A busy weekend in France has given us three new official candidates on the right to challenge president Emmanuel Macron in the 2022 presidential elections, which means France has four altogether. However, given the fall-out rate in French politics due to sexual or corruption scandals, conservative France can count herself lucky if at least one of them will make into the April finale.
The French right has been fed on the staple diet of the National Rally’s Marine Le Pen’s patriotism and increasingly mild anti-immigration rhetoric for years, but she is facing three new firebrand challengers as the faces of re-awakening French nationalism.
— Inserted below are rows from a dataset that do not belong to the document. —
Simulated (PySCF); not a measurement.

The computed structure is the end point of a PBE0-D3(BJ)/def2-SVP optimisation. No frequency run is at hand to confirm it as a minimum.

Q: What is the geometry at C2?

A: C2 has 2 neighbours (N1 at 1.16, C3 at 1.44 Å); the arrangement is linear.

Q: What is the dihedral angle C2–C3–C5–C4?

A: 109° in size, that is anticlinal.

First, Valerie Pécresse has been elected as the official candidate of the Republicans on Saturday, convincingly beating her second round rival Éric Ciotti with an over 30% majority. Ciotti, was perhaps the most right-wing of the five republican candidates, even though all of them have tried hard to convince their party that they are the ones to tackle out of control immigration and the anarchy of Muslim-dominated French suburbs.
In the end, weighing up the national mood, Pécresse was given the green light to lead the Republicans into the elections, as history shows that during elections French voters back off from radical candidates at the last minute, even those who they might otherwise agree with. For this reason, many commentators agree that despite their disastrous performance during the 2017 elections, a Republican candidate would have the best chance of defeating Macron.
Pécresse’s nomination, however, was almost completely overshadowed by the Sunday mass rally of the right’s candidate, Éric Zemmour, who has given his first major speech as an official presidential candidate. During the big reveal, he announced that his new party’s name will be “Reconquete”, meaning reconquest, which is a reference to the struggle to liberate the Iberian Peninsula from under Islamic rule that ended in the 15th century with the win of Spain’s Christian rulers.
Without going into exact details of Zemmour’s speech that are widely available online, his plans for mass deportations, taking away dual citizenship, zero immigration would, with over ten million Muslims now inhabiting France, lead to somewhere between violent mass unrest and bloody civil war. Zemmour did not mince his words about his country’s membership in international organizations either, calling from a withdrawal from NATO and stressing that France’s survival cannot depend on international treaties or the good-will of European judges.
As highlighted in the beginning, the presidential candidates’ personal life and business interests will come under scrutiny before the elections, and in this Zemmour already has a head-start. The scandal over his affair with his 28 years old assistant, and his loss of self-control, when he flipped the bird at an Antifa protester the other week, have already saw him slip over ten points in comparison with his October high.
Furthermore, he might be right about the need for a political U-turn that would be nothing short of a reconquest if he were to restore France’s sovereignty and law-and-order in its parallel societies, but the question is, whether he can garner enough public support for such radical and risky plans.
Finally, the success of Valerie Pécresse, has given France a third, somewhat accidental new independent presidential candidate in the form of Eric Ciotti. After his unsuccessful bid to be the Republican’s official candidate, on Sunday, he has announced that he is still running as an independent, and named his political movement “To the right.” In his views, he is very close to Zemmour, thus it comes as no surprise that during his Sunday speech the leader of the Reconquest has messaged Ciotti, saying, “Your place is among us”.
In the unlikely scenario that all the right’s candidates will make it to the April elections unscathed, this would give Macron the chance to face a fragmented and, judging by the hostile language over the weekend, an internally divided right in 2022. A lot can and will happen until then, but a hot-headed Zemmour who is childishly showing all his cards, and a more mainstream Le Pen who has given up on her trademark views on Islam, might give Macron a chance to slip back into the Elysée Palace in 2022. One thing is certain though, France’s national pride and its willingness to fight for its sovereignty is reawakening, the question is, whether this is not too little, too late.